Roundup: Top advisor to Thatcher says Britain should walk away from EU now

(160703) -- LONDON, July 3, 2016 (Xinhua) -- People take part in a march against the outcome of the recent EU referendum, in London, Britain, July 2, 2016. Around 40,000 people attended the anti-Brexit march after a petition with 4 million signatures was submitted to the parliament, calling for a second referendum. (Xinhua)

People take part in a march against the outcome of the recent EU referendum, in London, Britain, July 2, 2016. (Xinhua)

LONDON, Aug. 6 (Xinhua) — The economic guru who acted as an advisor to former British prime minister Margaret Thatcher says new premier Theresa May should walk away “lock, stock and barrel” from the EU without negotiating an exit deal.

The new department set up by May to work out an exit strategy insisted Saturday that the mechanism for London and Brussels parting company will not be triggered before the end of this year.

The call by Professor Patrick Minford has won backing from one veteran Conservative politician, the Daily Express newspaper reported Saturday.

Former cabinet minister John Redwood MP supported the call for Britain to make a rapid exit from the EU.

He told the newspaper: “I don’t want our 10 billion pounds (13 billion U.S. dollars) annual contribution to Brussels to continue a moment longer than it has to.”

Minford, professor of applied economics at the University of Cardiff, said recent surveys showing a rise in growth in Britain were being “conveniently forgotten by doom-mongers”.

Minford said: “The reality is that the situation of ordinary households today has never been better: real disposable incomes are rising at more than 3 percent and employment levels are at a record.”

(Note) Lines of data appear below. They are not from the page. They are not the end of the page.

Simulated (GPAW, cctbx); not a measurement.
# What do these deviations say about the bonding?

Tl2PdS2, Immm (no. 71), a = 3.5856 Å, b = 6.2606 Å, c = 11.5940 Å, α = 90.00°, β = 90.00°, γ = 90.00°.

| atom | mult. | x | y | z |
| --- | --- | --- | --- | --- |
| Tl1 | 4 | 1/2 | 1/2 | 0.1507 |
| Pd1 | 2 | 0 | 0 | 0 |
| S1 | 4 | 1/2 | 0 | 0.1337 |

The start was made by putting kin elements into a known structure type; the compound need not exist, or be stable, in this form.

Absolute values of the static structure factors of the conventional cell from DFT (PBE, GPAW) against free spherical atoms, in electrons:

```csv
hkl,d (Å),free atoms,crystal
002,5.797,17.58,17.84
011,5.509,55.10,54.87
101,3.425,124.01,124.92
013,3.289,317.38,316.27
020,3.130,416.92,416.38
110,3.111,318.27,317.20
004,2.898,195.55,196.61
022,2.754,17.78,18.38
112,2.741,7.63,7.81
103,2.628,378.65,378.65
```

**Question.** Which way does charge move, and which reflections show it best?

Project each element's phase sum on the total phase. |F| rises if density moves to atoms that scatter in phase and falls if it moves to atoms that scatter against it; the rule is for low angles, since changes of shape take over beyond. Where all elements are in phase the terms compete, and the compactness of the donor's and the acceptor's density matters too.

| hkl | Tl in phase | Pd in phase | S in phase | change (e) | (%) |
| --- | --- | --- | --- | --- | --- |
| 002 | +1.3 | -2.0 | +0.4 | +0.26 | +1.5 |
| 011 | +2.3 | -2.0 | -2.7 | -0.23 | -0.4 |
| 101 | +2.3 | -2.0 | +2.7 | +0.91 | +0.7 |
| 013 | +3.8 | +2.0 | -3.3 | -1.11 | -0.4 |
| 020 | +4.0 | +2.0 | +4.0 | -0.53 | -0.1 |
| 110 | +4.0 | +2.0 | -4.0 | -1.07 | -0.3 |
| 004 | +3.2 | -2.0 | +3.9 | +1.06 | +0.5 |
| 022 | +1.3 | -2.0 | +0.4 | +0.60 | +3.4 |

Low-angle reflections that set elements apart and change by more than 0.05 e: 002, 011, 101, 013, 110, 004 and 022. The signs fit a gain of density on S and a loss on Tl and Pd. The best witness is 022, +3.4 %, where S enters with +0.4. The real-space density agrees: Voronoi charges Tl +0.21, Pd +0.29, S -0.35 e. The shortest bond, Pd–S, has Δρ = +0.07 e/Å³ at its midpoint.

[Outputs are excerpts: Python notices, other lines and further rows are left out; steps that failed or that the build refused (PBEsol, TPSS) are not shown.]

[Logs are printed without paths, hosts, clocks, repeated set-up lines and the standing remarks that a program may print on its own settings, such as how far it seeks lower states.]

“Credit is easily available; and the Bank of England has (with the interest rate cut to 0.25 pct) made that easier still. The pound has dropped around 15 percent, as it usually does when the UK hits a bump in the road, and this represents a far bigger monetary stimulus than the Bank’s 0.25 percent cut in interest rates,” Minford said.

Minford welcomed progress by new International Trade Secretary Liam Fox for “getting off to a strong start in negotiating draft free trade agreements (FTAs) with countries around the world.”

“These countries will then lower their tariffs and trade barriers against us, and we ours against them,” suggested Minford.

“Once these high-visibility trade agreements are signed we should make sure we trade freely with all the rest of the world. Our ultimate aim should be to achieve unilateral free trade with all countries,” said Minford.

Describing the EU single market as highly protectionist, Minford claims it raises the prices of both food and manufactures by around 20 percent for UK consumers, adding: “When we leave the EU, protected prices will be replaced by world prices.”

He called on the “Ministry of Brexit” to withdraw Britain from Europe’s single market and move to unilateral free trade.

He said Theresa May should “save us all time and policy delays by simply walking away from the EU, lock, stock and barrel”.

A spokesman for the Department for Exiting the European Union said: “As the Prime Minister has previously said we will not trigger Article 50 before the end of 2016. We first want to have a UK-wide approach and clear objectives for negotiations settled. That’s the best way to get the best deal for Britain and make a success of Brexit.”